LFJL welcomes start of constitutional process, calls for more representation and public engagement

July 18, 2013

On 16 July 2013, Libya’s General National Congress (GNC) passed what is the most crucial law in its year term in office, the law (the Election Law) governing the election of the Constitutional Drafting Committee (the Committee). The Election Law sets forth the criteria for the electoral system, candidacy, and voting, which will determine who is able to participate in the constitution drafting and voting processes.

Initial details of the law announced by GNC President Abu Sahmain indicate the elections will take the form of first past the post system of independent candidates to elect the 60-member committee, as opposed to a parties list system.  Twenty seats will be allocated to each of the western, eastern and southern geographic regions. Women have been allocated six (6) seats, two (2) per region, while the following cultural and linguistic minority groups have been allocated two (2) seats each: the Tebu, the Amazigh, and the Tuareg.  

Lawyers for Justice in Libya (LFJL) acknowledges this as a commendable effort to achieve a diverse and inclusive Committee. LFJL expresses its concern, however, with the way in which representation is to be achieved. The quota allocated to women is insufficient where women represent 49% of the population.  Furthermore, the measures outlined in the Election Law to fulfill the quota may have a negative impact on women’s participation. In order to fulfill the quota some districts will be made to run only women candidates. Culturally, this may not be accepted, and may result in negativity towards women candidates or lack of participation. The GNC must ensure the ways in which these quotas are fulfilled, for example through districting, aim to foster and not hinder participation.

LFJL is further concerned by the lack of public consultations and engagement by members of congress with their constituents during the initial phase of the constitution-making process including the drafting of the Election Law. As part of LFJL’s Destoori tour, where we visited over 35 communities, we learned that elected officials have not returned to discuss the constitutional process in all but one community.
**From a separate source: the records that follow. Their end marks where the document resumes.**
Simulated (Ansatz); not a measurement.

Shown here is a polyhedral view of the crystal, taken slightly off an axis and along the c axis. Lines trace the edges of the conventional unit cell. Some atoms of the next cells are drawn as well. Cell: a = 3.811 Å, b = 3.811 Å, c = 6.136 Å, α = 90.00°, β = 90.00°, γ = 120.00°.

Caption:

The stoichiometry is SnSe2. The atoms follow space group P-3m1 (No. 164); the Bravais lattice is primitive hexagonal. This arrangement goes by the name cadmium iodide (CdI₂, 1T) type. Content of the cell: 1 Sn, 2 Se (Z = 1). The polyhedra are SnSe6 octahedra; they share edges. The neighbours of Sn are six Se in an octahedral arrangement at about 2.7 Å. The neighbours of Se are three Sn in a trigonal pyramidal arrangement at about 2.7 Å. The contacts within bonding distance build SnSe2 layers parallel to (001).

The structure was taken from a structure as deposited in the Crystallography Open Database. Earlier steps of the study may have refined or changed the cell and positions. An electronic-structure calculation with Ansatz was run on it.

“We acknowledge and praise the GNC’s attempts at inclusiveness, and welcome the President of the GNC’s emphasis on public legitimacy as achieved through elections and a referendum on the constitution,” said LFJL Director Elham Saudi. “However, in such a critical process, where the rights of all people are at stake, there must be true representation by fostering the participation of everyday people within Libya, so that the final outcome, the constitution, reflects the aspirations of all people.  A quota alone will not achieve that if efforts to engage the public at the grassroots prior to the election is not a fundamental part of the process,” added Saudi.

The opaque and vague process with which the Election Law was passed indicates that the GNC has not yet appreciated the need to engage the population and foster public participation, through public consultation or outreach by members of the GNC to their constituents. Key features of the rule of law are accessibility of laws and transparency in the drafting process.

LFJL urges the government to make a stronger effort to engage with the public throughout the entire constitution-making process, beyond the two occasions of public voting, to ensure that the public is informed ahead of both elections and to ensure that the constitution receives the public legitimacy it deserves.

What are your thoughts?

  • Are the six seats allocated to women enough to ensure that the participation of women is not merely tokenistic in nature? Is it fair representation for half of Libya’s population? 

  • Are minorities adequately represented with 2 seats per group? Should more be done to ensure their active participation such as electoral districting which is sensitive to minority populations’ geographic locations?  

  • What about other groups not mentioned such as religious minorities, special needs citizens, political minorities, etc.? Do they deserve a voice on the Committee?  

  • Should the Political Isolation Law apply to candidates running for the Committee, even if the constitution is intended to last longer than the 10-year period of isolation provided for in the Political Isolation Law?  

  • Was the GNC sufficiently engaged with the public and with civil society during the drafting of the law? Was the process transparent and did it foster public opinion?